Six employees handle the final assembly of every NASCAR racer to ensure consistency.
A seven-post shaker rig helps tune suspension variables, especially shock absorbers. Spring rates and ride heights are developed in two kinematics rigs. There are 17 surface plates for chassis setup.
Jointed hubs allow the rigid rear axles to provide adjustable wheel camber—up to 3.5 degrees negative. Up to nine degrees of negative camber is used on ovals at the right front corner. The left front wheel camber setting varies between 4 and 9 degrees positive.
Up to 3000 pounds of downforce is generated by the NASCAR racers at 200 mph by the front splitter, rear spoiler, and wind tunnel–tuned bodywork. AeroDyn and Windshear wind tunnels are located only a few miles from Penske's Racing facilities.
NASCAR racers' minimum weight is 3300 pounds—not counting the driver or fuel. Approximately 150 pounds of lead ballast is positioned inside frame rails to make legal weight. The cars' center of gravity height is 12–13 inches.
A fleet of 24 Freightliner tractor-trailers logs over a million miles per year delivering Penske race cars to the track. Pulling 80,000 pounds of trailer and load, they achieve about 6.2 mpg; that's up 1.5 mpg, thanks to an 1800-pound diet and turbo-compound engine technology.

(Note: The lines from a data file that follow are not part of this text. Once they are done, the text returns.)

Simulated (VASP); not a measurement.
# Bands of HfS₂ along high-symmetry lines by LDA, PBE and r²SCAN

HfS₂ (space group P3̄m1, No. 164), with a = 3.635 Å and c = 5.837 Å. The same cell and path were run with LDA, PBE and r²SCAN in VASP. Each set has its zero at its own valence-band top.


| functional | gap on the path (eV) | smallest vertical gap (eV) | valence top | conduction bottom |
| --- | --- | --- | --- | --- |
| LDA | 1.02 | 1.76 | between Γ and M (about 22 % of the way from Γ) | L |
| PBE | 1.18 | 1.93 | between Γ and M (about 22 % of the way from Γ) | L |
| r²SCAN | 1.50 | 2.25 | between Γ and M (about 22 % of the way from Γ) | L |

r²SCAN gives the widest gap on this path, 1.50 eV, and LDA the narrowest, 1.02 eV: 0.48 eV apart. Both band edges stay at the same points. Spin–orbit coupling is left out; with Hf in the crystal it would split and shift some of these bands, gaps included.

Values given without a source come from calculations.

Known for ages as the Captain, Penske runs the tightest ship in racing. With the competition to win sponsor support even more intense than the fender-to-fender track competition, Penske Racing's Mooresville performance palace must certainly be an impressive sight for potential backers. Thus, the facility not only is impressive, but it also is a shrewd investment.